Reading tip of the day: “The plastic backlash”

Stephen Buranyi, “The plastic backlash: what’s behind our sudden rage – and will it make a difference?”, The Guardian (13 November 2018).

Let’s start the new year on an ecological note. Many readers likely noticed that in the recent months in Europe but also elsewhere in the world, there has been a growing momentum against the use of plastics. The dangers of plastics for environment received a high-profile publicity for instance thanks to the BBC series Blue Planet II, which dedicated six minutes of its last episode to animals who died because they were stuck in netting or with guts full of plastics.

Both individuals, groups and authorities such as the EU have been recently taking steps to reduce the use of plastics. However, getting rid of them is not as straightforward as one may think – they are everywhere, for instance, in the form of microplastics in clothes, or in tyres, from which they are being shed in a large quantity.

The article linked below was published in The Guardian in November 2018 is a very helpful overview of the history of use and manufacturing of plastics, as well as of the recent momentum that has been building against their use. Recommended reading for anybody with an interest in this worthy cause.

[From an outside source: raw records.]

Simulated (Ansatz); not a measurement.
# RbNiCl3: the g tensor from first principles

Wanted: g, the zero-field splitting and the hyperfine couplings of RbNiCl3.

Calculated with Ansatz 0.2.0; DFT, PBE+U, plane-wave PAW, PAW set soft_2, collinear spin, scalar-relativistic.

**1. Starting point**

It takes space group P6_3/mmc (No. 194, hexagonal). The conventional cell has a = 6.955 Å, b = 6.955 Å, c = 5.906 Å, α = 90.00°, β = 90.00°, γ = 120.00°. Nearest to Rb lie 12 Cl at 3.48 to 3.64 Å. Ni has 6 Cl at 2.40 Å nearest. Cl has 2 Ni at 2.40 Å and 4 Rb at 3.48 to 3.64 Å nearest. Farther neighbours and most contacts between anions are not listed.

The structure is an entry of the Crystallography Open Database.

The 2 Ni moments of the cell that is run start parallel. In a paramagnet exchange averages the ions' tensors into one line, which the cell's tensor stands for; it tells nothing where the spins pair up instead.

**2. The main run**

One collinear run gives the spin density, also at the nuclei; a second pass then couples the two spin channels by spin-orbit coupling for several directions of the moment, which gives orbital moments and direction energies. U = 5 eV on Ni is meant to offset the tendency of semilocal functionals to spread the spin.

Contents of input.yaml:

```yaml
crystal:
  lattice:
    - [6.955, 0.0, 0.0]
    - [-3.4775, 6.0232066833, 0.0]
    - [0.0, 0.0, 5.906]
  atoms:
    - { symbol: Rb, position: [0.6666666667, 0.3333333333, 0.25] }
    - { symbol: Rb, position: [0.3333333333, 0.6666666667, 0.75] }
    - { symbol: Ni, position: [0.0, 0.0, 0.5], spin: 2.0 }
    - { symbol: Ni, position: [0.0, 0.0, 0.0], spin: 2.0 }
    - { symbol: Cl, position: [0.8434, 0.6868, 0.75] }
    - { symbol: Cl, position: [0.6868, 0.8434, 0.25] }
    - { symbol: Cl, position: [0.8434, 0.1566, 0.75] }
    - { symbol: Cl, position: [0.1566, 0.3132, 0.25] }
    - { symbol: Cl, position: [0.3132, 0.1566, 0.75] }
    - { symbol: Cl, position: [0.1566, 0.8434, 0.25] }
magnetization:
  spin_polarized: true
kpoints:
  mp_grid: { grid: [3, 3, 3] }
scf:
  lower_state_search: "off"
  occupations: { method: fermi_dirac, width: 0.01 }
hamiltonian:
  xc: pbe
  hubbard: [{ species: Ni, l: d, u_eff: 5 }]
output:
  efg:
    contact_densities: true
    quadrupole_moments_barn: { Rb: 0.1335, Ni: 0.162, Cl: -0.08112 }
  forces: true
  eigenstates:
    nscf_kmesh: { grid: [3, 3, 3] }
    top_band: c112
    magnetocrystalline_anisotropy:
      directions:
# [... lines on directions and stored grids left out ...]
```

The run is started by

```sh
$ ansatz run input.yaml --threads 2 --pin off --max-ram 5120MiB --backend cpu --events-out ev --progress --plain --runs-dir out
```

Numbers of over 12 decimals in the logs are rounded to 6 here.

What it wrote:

For inspiration, there are two quotations worth underlining in particular:

Plastic is everywhere not because it was always better than the natural materials it replaced, but because it was lighter and cheaper – so much cheaper, in fact, that it was easier to justify throwing away. Customers found this convenient, and businesses were happy to sell them a new plastic container for every soda or sandwich they bought. In the same way steel enabled new frontiers in building, plastic made possible the cheap and disposable consumer culture that we have come to take for granted. To take on plastic is in some way to take on consumerism itself. It requires us to recognise just how radically our way of life has reshaped the planet in the span of a single lifetime, and ask whether it is too much.

And

But plastic no longer seems like this. It is still immediate – it’s in our household products, coffee cups, teabags and clothing – but it seems to have escaped our ability to catch it. It slips through our fingers and our water filters and sloshes into rivers and oceans like effluent from a sinister industrial factory. It is no longer embodied by a Big Mac container on the side of the road. It has come to seem more like a previously unnoticed chemical listed halfway down the small print on a hairspray bottle, ready to mutate fish or punch a hole in the ozone layer.